I would like to make two apologies. First, I do not have even a quarter of the writing talent that Grim, or my co-bloggers, possess here in the Hall. Finally, my apologies for not using the comments area for this, as my reply is something that I feel needs it’s own post.

I do believe that we should, in some ways, model our conduct on the gentlemen of old. I do not believe that every American man can attain the status of Gentleman. No matter how good his character, devotion to arms, or other abilities driven by steadfast resolve.

Put simply, we will always fall short in one key area: Nobility.

From a linguistic perspective, a Gentleman is strictly defined as a man of superior, noble, social station. This is why I feel it is a dishonest usage.

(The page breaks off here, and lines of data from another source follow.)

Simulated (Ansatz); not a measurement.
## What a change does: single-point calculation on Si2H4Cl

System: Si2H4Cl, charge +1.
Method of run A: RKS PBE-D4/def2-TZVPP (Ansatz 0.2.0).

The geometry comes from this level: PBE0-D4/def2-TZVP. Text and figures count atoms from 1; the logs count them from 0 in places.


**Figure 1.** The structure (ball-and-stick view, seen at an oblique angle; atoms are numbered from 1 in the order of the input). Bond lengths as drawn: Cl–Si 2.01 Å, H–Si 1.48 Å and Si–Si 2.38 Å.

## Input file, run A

Blackstone confirms that requirement right from the start:

“ALL degrees of nobility and honour are derived from the king as their fountaina : and he may inftitute what new titles he pleafes.”
Blackstone Book I Chap 12

To compound the problem, we have an intrinsic, as Americans, misapplication of what nobility truly means.

George F. Jones pointed out in both Honor in German Literature & Southern Honor, that the understanding of ‘noble’ had drastically changed when the Christian Guilt Culture supplanted the Germanic Shame Culture (incidentally, giving birth to the, then foreign, concept of Chivalry), and again changed in the North East during the birth of our United States and finally changing that last bastion of the Old South during the post-Civil War era.

Jones’ point is that noble is something recognized and confirmed by a sovereign and not something one feels about ones self. I would agree as I take deeds as the measure of a man. As such an action is not a noble action unless recognized. How you internalize an action is between you and your God or Gods; neither of which means anything to me. When a man says, “I am a man of honor”, it is a meaningless statement to me. While I will give leave of Right Good Will, and thus give you the benefit of the doubt, I will come to judge your deeds.

The next problem goes back to Blackstone; who are we to confer that status? Staying true to the roots of sovereignty, I could confer noble status only as far as my reach. Meaning, if thirty men swore oath to me as liege, my confirmation has meaning only among those men and their families. In the United States that is officially meaningless as we do not recognize peerage.

So I have a problem with the use of gentleman as anything other than a term of politeness in speech; “Ladies and Gentleman, if I can have your attention”, “That gentleman over there is Mr. Smith”, etc. Yes, an incorrect usage as well… but one that is not as dishonest in my eyes.

I feel a greater honesty in saying that Grim is an Honorable Man as opposed to a Gentleman. There is my recognition of honorable conduct, without the assumption of a shared sovereign with reach over us both, nor dependant on contrary views of nobility.